Shelling between Azerbaijan and Armenia smashes brief ceasefire

Slideshow ( 5 images )

BAKU/YEREVAN (Reuters) - Azerbaijan and Armenia accused each other of shelling military positions and villages on Thursday, breaking a day of ceasefire in border clashes between the two former Soviet republics.

Eleven Azeri soldiers and a civilian, and four Armenian servicemen, have died since Sunday in renewed conflict between countries who fought a 1990s war in the mountainous Nagorno-Karabakh region.

International concern is heightened because of the threat to stability in a region serving as a corridor for pipelines taking oil and gas from the Caspian Sea to global markets.

Both countries’ defence ministries accused the other of firing mortars from before dawn and encroaching on territory, though there were no casualties reported.

It was “the first serious violation of the fragile ceasefire established yesterday,” the Armenian ministry said.
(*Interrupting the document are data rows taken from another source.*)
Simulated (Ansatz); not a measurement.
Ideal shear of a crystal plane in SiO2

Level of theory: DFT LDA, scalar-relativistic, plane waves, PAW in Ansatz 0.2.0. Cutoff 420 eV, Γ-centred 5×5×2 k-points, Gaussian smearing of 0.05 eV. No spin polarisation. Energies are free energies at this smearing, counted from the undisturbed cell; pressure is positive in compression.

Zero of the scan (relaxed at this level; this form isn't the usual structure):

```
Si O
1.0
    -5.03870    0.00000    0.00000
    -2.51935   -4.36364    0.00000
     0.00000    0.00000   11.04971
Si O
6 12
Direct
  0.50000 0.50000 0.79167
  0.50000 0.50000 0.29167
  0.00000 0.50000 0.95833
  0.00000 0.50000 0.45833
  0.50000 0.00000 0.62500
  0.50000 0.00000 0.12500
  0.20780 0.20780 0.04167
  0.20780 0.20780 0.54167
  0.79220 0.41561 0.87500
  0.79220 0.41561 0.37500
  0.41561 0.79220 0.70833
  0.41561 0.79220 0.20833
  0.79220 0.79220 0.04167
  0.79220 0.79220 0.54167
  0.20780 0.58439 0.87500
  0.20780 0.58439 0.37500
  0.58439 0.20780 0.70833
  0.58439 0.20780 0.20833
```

The neighbours have long been in conflict over Azerbaijan’s breakaway, mainly ethnic Armenian region of Nagorno-Karabakh. But the latest flareups are around the Tavush region in northeast Armenia, some 300 km (190 miles) from the enclave.

Ethnic Armenians in Nagorno-Karabakh declared independence during a conflict that broke out as the Soviet Union collapsed in 1991. Though a ceasefire was agreed in 1994, Azerbaijan and Armenia frequently accuse each other of attacks around Nagorno-Karabakh and along the separate Azeri-Armenian frontier.